105. The Court has also held that the right to conscientious objection guaranteed by Article 9 of the Convention would be illusory if a State were allowed to organise and implement its system of alternative service in a way that would fail to offer – whether in law or in practice – an alternative to military service of a genuinely civilian nature and one which was not deterrent or punitive in character. It is therefore necessary to determine whether the alternative national defence service available to the applicant at the material time complied with those requirements (see Adyan and Others, cited above, § 67).

106. The Court acknowledges the fact that the work performed by alternative national defence service workers is of a civilian nature; yet, this is of no consequence. In Adyan and Others (cited above, § 68), the Court held that “the nature of the work performed is only one of the factors to be taken into account when deciding whether alternative service is of a genuinely civilian nature. Such factors as authority, control, applicable rules and appearances may also be important for the determination of that question.”
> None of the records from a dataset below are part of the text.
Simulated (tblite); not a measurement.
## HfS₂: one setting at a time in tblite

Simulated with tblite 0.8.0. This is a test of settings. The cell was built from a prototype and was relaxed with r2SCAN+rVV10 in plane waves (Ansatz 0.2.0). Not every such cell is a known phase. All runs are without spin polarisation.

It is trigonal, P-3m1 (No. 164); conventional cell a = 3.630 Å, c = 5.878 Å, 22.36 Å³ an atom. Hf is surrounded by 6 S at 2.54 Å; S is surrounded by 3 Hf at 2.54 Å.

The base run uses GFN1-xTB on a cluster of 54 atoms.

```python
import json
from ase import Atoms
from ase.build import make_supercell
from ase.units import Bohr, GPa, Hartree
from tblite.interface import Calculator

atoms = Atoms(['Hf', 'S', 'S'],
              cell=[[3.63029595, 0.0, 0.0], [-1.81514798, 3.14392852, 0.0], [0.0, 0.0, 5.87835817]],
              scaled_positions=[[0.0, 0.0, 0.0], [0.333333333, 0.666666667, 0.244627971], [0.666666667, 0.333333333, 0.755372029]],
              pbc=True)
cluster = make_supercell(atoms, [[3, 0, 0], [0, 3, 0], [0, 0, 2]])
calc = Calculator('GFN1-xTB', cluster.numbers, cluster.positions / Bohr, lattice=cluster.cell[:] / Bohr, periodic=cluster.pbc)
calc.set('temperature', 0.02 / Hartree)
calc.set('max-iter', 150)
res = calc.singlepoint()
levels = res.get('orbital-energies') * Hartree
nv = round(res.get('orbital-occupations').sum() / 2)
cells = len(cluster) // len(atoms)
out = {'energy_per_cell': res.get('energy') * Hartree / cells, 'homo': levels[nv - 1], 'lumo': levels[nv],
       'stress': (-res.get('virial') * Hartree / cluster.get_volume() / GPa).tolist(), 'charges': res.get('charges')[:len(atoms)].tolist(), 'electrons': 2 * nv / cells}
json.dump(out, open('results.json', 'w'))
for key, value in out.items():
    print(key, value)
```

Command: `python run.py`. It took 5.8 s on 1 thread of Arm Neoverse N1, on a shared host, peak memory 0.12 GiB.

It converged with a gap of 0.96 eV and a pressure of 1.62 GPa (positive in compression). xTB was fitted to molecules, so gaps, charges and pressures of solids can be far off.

107. In the present case the Court refers to several aspects of the Regulations established by Government Resolution no. 206 regarding alternative national defence service (see paragraph 37 above), as well as to certain provisions of the Law on Conscription, that places the service directly under the supervision and control of the military, which makes this service similar to the one considered in Adyan and Others (cited above). In particular, it refers to the following elements: 1) persons performing alternative national defence service are referred to as “military conscripts” and/or “military draftees” throughout the Law on Conscription and the Regulations; 2) the type of work to be performed is assigned by the military (paragraphs 6 and 8 of the Regulations; and Article 17 § 2 of the Law on Conscription); 3) if no civilian work assignment is available, “the military conscript will be assigned to perform alternative service in the national defence system institutions” (paragraph 9 of the Regulations); 4) the “military conscript” is taken to his assigned place of work by the military and is given the same “provisions (except for living quarters and clothing)” as “military service soldiers” (paragraphs 12 and 13 of the Regulations; and Article 16 § 5 of the Law on Conscription); 5) the manager of the institution where the “military conscript” performs his work immediately notifies the military in writing about “the [military conscript’s] appointment, specific tasks, conditions and work time”, and provides the military with a monthly “time roster” for the “military conscript” (paragraphs 14 and 20.4 of the Regulations); 6) a “military conscript” performing alternative national defence service “cannot be dismissed” for disciplinary violations by the manager of the institution where he is working, without the approval of the military (paragraph 22 of the Regulations). Besides, under Article 26 of the Law on Conscription (see paragraph 33 above), in the event of mobilisation, the “military conscript” performing “alternative national defence service” may be “summoned to perform military service”. These observations show that alternative national defence service is intrinsically linked to military service, and therefore cannot be seen as separate civilian service.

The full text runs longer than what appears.